FIVE: Sub specie aeternitatis
It means, translated from the Latin, ‘under the aspect of eternity’ – a memorable phrase from the Ethics, published in 1677 by the Dutch philosopher Baruch Spinoza. For Spinoza, the task of philosophy is to teach us to look at things, especially our own suffering and disappointment, ‘under the aspect of eternity,’ that is, as though we were gazing down at the earth from very far away or from a different star (Spinoza’s outlook was much indebted to Galileo). From this lofty perspective, the incidents that trouble us no longer have to seem so shocking or so large. What is a divorce or a sacking when contemplated from the lunar surface? What is a rejection in love judged against the earth’s 4.5 billion year history? Our nature means that we’ll always be pulled to exaggerate the here and now, but our reasoned intelligence gives us access to a unique alternative perspective, in which we participate in what Spinoza called ‘eternal totality’, and can cease railing against the status quo, submitting to the flow of events with clear-eyed serenity instead.
SIX: Aus so krummem Holze, als woraus der Mensch gemacht ist, kann nichts ganz Gerades gezimmert werden.

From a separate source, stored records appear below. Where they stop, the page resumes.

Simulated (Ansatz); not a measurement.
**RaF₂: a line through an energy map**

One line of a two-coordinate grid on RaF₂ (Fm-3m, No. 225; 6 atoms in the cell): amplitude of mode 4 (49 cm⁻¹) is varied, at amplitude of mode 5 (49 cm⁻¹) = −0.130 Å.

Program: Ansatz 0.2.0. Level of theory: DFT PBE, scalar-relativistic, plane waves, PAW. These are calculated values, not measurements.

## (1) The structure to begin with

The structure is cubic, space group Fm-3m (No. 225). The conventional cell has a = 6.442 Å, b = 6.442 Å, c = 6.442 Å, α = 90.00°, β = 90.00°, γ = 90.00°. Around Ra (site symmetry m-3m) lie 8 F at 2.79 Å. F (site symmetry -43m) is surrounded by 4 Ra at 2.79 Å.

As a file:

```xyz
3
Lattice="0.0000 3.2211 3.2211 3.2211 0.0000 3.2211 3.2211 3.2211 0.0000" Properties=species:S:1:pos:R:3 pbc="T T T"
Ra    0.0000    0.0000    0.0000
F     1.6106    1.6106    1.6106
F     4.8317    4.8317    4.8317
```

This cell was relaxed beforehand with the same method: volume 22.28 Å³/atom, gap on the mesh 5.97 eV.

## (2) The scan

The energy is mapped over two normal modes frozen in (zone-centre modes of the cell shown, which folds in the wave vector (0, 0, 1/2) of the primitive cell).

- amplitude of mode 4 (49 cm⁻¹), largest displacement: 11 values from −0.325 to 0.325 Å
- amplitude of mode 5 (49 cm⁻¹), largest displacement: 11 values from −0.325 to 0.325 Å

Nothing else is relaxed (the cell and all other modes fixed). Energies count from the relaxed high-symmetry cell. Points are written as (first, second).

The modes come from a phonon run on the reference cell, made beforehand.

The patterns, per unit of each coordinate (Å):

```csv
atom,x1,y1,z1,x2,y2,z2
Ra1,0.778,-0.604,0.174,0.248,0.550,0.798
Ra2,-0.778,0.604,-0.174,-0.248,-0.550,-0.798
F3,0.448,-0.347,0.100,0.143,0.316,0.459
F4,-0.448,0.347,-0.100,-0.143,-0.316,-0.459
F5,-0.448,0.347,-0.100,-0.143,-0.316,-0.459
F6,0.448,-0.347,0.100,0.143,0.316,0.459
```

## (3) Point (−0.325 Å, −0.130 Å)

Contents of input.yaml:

It’s a slightly daunting and long German phrase but a hugely arresting and redemptive one, central to the spirit of Western philosophy: ‘Out of the crooked timber of humanity, no straight thing was ever made.’ So wrote the German eighteenth century philosopher Immanuel Kant, who urged us to recognise that nothing that human beings do can ever be less than slightly wonky, because we are creatures as much of passion and erroneous instinct as of reason and noble intelligence. The wise accept this dark reality head on and so do not expect perfection. When designing governments, they do not presume that rationality will triumph; they do everything to assume that error and folly will try to have their way – and create structures to contain them. When they marry, with comparable realism, they never expect that one person can be everything to them and then harangue a partner when they turn out not to be. An acceptance of our crooked nature isn’t dispiriting, it’s the birth of generosity and dark good humour. Not least, added Kant, crooked beams can make for beautiful floors, in the hands of a talented carpenter.